There was probably a big 50-year anniversary celebration of the end of World War I in 1968, but I wasn’t born until the year after that so I missed it. I was here for the 100-year anniversary of the Nov. 11 armistice, though, now celebrated as Veterans Day.
Folks started commemorating Great War anniversaries four years ago, marking the 1914 start of the world-wide conflict. It didn’t seem as long as it would have 100 years ago during the War to End All Wars, but it seemed long enough, marking centennials of each offensive, milestone, and advancement in technology.
U.S. troops didn’t start arriving in France and fighting much before last summer, 100 years ago, but there were still 204,000 Americans wounded, and 110,000 Americans killed.
Hard to imagine. There were still World War I veterans around when I was little, who went through that. They’d come to the school to share some of their stories, or were just at church or other gatherings. I remember one or two World War I veterans at VFW meetings in the early 1990s.

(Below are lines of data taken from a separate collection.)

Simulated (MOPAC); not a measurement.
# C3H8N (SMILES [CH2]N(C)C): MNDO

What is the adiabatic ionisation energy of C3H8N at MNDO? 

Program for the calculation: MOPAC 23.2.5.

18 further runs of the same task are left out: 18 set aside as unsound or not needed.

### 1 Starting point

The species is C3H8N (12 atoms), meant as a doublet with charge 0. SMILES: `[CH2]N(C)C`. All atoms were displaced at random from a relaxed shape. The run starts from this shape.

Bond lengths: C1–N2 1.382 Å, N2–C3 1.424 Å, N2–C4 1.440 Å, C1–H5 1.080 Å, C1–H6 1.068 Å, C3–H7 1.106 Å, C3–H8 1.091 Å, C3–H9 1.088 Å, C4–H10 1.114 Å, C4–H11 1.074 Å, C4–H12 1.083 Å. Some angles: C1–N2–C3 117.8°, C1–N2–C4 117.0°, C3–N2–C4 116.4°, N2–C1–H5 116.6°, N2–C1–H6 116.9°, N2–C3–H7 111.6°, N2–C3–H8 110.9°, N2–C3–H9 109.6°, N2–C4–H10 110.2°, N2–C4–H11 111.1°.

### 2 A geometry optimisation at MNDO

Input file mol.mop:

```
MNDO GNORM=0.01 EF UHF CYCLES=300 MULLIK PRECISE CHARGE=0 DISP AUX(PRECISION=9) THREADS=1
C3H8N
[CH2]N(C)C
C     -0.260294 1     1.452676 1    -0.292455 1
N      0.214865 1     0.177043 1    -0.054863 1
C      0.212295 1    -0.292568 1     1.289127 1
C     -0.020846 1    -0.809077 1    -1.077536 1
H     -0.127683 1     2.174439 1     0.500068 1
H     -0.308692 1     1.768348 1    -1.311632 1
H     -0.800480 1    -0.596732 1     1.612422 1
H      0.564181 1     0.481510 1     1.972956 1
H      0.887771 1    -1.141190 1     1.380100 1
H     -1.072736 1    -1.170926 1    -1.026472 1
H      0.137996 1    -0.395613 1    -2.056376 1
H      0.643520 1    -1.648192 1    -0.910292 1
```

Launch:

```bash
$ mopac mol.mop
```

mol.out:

The century anniversary of 1918 means the 20s are right around the corner. I’ve long been fascinated with the Roaring ’20s, with its zoot-suited gangsters and G-men, all duking it out with Tommy guns in their trenchcoats and fedoras, flapper girls with their bobbed hair, dancing to jazz with their fellas.
Mostly because of the Star Trek episode “A Piece of the Action,” with Kirk and Spock taking over a planet of prohibition-era gangsters.
Poppy the flapper ghost is my favorite character on Netflix’s “Haunting of Hill House,” talking about “screaming meemies” and telling victims to “shake a leg” when seducing them to the dark side.
And the junior high kids are getting into the act, with their theatrical production of “Thoroughly Modern Miller Jr.”
Hopefully the 2020s won’t roar as much as the 1920s, but bringing back some of the slang would be fun, things like “sockdollager” for an event or action of great importance; “everything’s jake” for “it’s fine”; or “ossified,” “on a toot,” “spifflicated,” or “zozzled,” which all mean being drunk.